Money for old notes: A Melbourne entrepreneur has made the world's first new-vehicle Bitcoin transaction, exchanging just over 100 of the internet cash credits for one of Tomcar's go-anywhere utilities.

Australian off-road utility-maker Tomcar closes world-first transaction with Bitcoin

6 Mar 2015

AUSTRALIAN all-terrain vehicle builder Tomcar has become the first auto manufacturer in the world to sell a new vehicle using the emerging, but still largely unknown alternative currency Bitcoin.

The Melbourne-based manufacturer officially recognised Bitcoin as a method of payment for its off-road vehicles in 2013, but until last month its customers had only bought Tomcar vehicles using Australian dollars.

Instead of handing over $31,000, 21st Century Education and Media Group CEO Jamie McIntyre paid 102.0424 Bitcoin for his Tomcar off-roader, marking the milestone new-vehicle payment.

The Melbourne-based publisher produces a range of finance, banking and trading magazines, including a publication due to launch next month that specifically focuses on the new currency.

Mr McIntyre bought the Tomcar as a present for his father who is a farmer and said that free or minimal-fee transactions possible with Bitcoin loosen the grip of large banking corporations with conventional currencies.

“I’m a huge supporter of Bitcoin as I believe it’s a disruptive technology that can reshape the banks’ dominance over the issuance of money,” he said.

Tomcar claims to be the world's first car manufacturer to accept Bitcoin payments, with electric car start-up Tesla following closely behind, but the Californian-based EV-maker has yet to announce any sales using the currency.

Tomcar Australia CEO David Brim said the company's adoption of Bitcoin has the potential to cut costs, especially when dealing with overseas transactions.

 center imageFrom left: Tomcar CEO David Brim and Bitcoin chief scientist Gavin Andresen.

“We’ve been a strong supporter of Bitcoin for a number of years as it allows overseas transactions with fewer fees and exchange rate fluctuations,” he said.

"This sale justifies our faith in the currency and shows that there are people out there who own Bitcoins and like to spend them.”

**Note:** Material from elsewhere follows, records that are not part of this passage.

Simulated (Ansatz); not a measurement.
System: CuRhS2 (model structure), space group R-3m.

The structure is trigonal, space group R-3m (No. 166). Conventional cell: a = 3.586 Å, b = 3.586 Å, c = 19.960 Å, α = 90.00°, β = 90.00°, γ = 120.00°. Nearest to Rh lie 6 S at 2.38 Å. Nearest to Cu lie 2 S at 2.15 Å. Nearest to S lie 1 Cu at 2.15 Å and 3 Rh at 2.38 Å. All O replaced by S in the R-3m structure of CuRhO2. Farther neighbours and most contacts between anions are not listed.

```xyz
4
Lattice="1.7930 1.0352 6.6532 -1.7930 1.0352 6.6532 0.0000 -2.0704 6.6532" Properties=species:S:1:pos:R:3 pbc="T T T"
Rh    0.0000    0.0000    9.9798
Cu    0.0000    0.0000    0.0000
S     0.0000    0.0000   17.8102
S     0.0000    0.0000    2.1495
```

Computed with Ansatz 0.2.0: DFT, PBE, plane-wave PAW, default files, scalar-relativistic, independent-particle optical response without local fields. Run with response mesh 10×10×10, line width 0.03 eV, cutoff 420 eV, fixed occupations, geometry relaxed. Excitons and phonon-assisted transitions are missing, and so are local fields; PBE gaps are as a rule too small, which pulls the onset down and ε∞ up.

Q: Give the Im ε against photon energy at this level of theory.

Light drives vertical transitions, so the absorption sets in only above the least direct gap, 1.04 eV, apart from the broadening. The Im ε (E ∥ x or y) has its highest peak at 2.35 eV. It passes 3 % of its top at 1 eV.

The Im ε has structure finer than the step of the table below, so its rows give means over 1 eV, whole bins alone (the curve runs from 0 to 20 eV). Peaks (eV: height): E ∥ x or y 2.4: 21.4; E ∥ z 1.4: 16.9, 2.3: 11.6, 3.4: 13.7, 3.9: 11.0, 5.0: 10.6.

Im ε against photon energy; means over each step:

As an Australian start-up business, Tomcar has embraced lean manufacturing and management systems such as cloud computing, scalable production and mobile computing, and sees Bitcoin as another innovative technology with the potential to minimise costs.

In December 2013 a Californian Lamborghini dealership claimed to have made the first car Bitcoin sale, handing over a used Tesla Model S in exchange for 91.4 Bitcoins, but the Tomcar sale appears to be the first of its kind by a manufacturer.

As more traders have accepted the new currency, the value of one Bitcoin has fluctuated. When Lamborghini Newport Beach sold the pre-owned Tesla, one Bitcoin was worth about $1000 but at the time of writing, its value equaled $353.72.

Bitcoin's initial popularity grew alongside so-called “dark web” businesses such as the now defunct Silk Road website thanks to its self-regulating and anonymous nature, but a growing number of legal and legitimate organisations are now adopting the currency.

In September 2014, 76,000 merchants and businesses were accepting Bitcoin worldwide with that number increasing exponentially.

Tomcar produces its range of Australian-made all-terrain vehicles in Melbourne's eastern suburbs, and for customers wanting to spend conventional notes and coins, the line-up starts from $24,950 for its entry-level TM2.